Week #36 – The Lion, the Witch, and the Wardrobe by CS Lewis

Last year on Mondays we had fun with books. This year, we'll look at most of the same books but also some new ones, and see if the first line [or first paragraph] met the goal of a first line which is ==> to hook the reader's attention.

Here are some tips on writing a first line

https://www.masterclass.com/articles/tips-for-writing-the-opening-line-of-your-novel

Week #36 – The Lion, the Witch, and the Wardrobe by CS Lewis

https://en.wikipedia.org/wiki/The_Lion,_the_Witch_and_the_Wardrobe

https://gutenberg.ca/ebooks/lewiscs-thelionthewitchandthewardrobe/lewiscs-thelionthewitchandthewardrobe-00-h.html

First published: October 16, 1950

Here's what the story is about: The first book in the Chronicles of Narnia. Siblings Peter, Susan, Edmund, and Lucy, step through a wardrobe door and into Narnia, a land frozen in eternal winter and enslaved by the White Witch. Aslan the Great Lion gives his life to save one of the children and later rises from the dead, an allegory of Jesus Christ. Aslan and the children work to free Narnia from the White Witch.

First line/paragraph:

Once there were four children whose names were Peter, Susan, Edmund and Lucy. This story is about something that happened to them when they were sent away from London during the war because of the air-raids. They were sent to the house of an old Professor who lived in the heart of the country, ten miles from the nearest railway station and two miles from the nearest post office. He had no wife and he lived in a very large house with a housekeeper called Mrs. Macready and three servants. (Their names were Ivy, Margaret and Betty, but they do not come into the story much.) He himself was a very old man with shaggy white hair, which grew over most of his face as well as on his head, and they liked him almost at once; but on the first evening when he came out to meet them at the front door he was so odd-looking that Lucy (who was the youngest) was a little afraid of him, and Edmund (who was the next youngest) wanted to laugh and had to keep on pretending he was blowing his nose to hide it. 

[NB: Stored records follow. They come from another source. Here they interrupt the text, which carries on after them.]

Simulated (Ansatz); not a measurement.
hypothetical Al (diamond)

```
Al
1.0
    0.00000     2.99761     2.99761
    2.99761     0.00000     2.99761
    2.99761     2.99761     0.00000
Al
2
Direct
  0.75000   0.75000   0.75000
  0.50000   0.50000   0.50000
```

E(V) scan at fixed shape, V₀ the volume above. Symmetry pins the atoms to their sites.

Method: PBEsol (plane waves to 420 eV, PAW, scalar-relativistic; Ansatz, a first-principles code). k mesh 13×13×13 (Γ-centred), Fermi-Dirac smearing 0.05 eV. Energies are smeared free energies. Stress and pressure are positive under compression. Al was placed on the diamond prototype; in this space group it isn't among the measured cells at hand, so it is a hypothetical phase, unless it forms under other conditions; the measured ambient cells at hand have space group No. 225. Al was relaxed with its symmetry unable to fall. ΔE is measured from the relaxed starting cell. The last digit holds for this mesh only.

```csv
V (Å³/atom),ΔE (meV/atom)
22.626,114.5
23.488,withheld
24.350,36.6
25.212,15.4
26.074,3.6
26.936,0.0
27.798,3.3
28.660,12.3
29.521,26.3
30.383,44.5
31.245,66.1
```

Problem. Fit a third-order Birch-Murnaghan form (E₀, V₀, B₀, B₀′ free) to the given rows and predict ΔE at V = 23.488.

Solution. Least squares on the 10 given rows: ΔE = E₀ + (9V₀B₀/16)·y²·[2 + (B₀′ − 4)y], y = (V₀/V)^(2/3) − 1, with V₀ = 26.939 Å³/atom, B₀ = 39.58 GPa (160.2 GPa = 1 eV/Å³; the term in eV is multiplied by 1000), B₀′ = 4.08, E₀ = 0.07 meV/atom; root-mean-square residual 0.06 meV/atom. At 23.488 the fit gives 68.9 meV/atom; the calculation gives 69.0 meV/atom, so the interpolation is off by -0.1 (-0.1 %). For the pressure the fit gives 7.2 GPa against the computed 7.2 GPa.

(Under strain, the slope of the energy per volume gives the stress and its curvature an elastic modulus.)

This story has an obvious storyteller and is in omniscient POV. The first paragraph is an introduction and gives background, The reader is introduced to four children and various other characters, and we are told the children were evacuated from London because of war. We don't have anything of the plot yet, just this background. I'm not hooked yet but I'll probably give it a page or two to see if something happens.

Does this first line/paragraph hook your attention? If you had never heard of this story, would you buy this book in 2024? Knowing the story, would you change the first line? Tell us in the comments!